In some of the poorest countries in the world, poachers pose an imminent threat to animals such as elephants, rhinos and tigers. Despite international efforts aimed at deterrence, the battle is coming down to one, predictable thing: money.
As prices for items such as ivory and rhino horn have risen sharply, wages for wildlife rangers have plateaued or fallen dramatically. In Cambodia, for instance, rangers’ salaries over the past few years have dropped from $100 a month to $30 a month. So when criminal poaching syndicates offer huge payoffs, many take the deal.
And according to senior conservation officials, corruption continues to rise.
"There's more money floating around now from the poachers, so it's more of a problem than ever before," Sean Willmore, president of the Australian-based International Ranger Federation, told The Guardian.
The problem is particularly acute in Tanzania, where half of the country’s elephants have been killed in the last three years. In this East African country, payoffs for helping poachers offer a far better wage than the average salary. Furthermore, corruption spreads to all levels of government. Last year, the Tanzania's minister and top officials at the Wildlife Department were fired for accepting bribes from professional hunters, as well as helping arrange the transport of 116 live animals by jumbo jet to Qatar.
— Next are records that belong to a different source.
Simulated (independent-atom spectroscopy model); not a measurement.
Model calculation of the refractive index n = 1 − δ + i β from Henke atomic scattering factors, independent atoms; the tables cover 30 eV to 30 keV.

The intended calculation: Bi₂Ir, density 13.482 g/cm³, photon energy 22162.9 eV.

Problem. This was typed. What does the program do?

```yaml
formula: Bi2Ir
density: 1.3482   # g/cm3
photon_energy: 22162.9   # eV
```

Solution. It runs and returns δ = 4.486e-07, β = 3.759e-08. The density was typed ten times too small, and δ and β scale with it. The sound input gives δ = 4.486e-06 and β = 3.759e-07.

With weak fines for corruption, there is little incentive to stop. Anyone convicted faces a $13 fee—well worth the risk if you make a $2,000 cut from the ivory of a single elephant.
Pratik Patel, the chief executive of the African Wildlife Trust, believes corruption rates among rangers in east Africa are close to 50 percent. While animals within the boundaries of big-name national parks such as the Serengeti don’t face major problems, the majority of animals live in areas where protection is sparse.
The growing realization is that the finances are in the poachers’ favor—a sad and dangerous position for rangers who need to feed their families.
"We want rangers to be rewarded better, but not just financially,” Willmore said. “They need respect and proper support from their governments. The governments also need to clean things up and get rid of the bad eggs."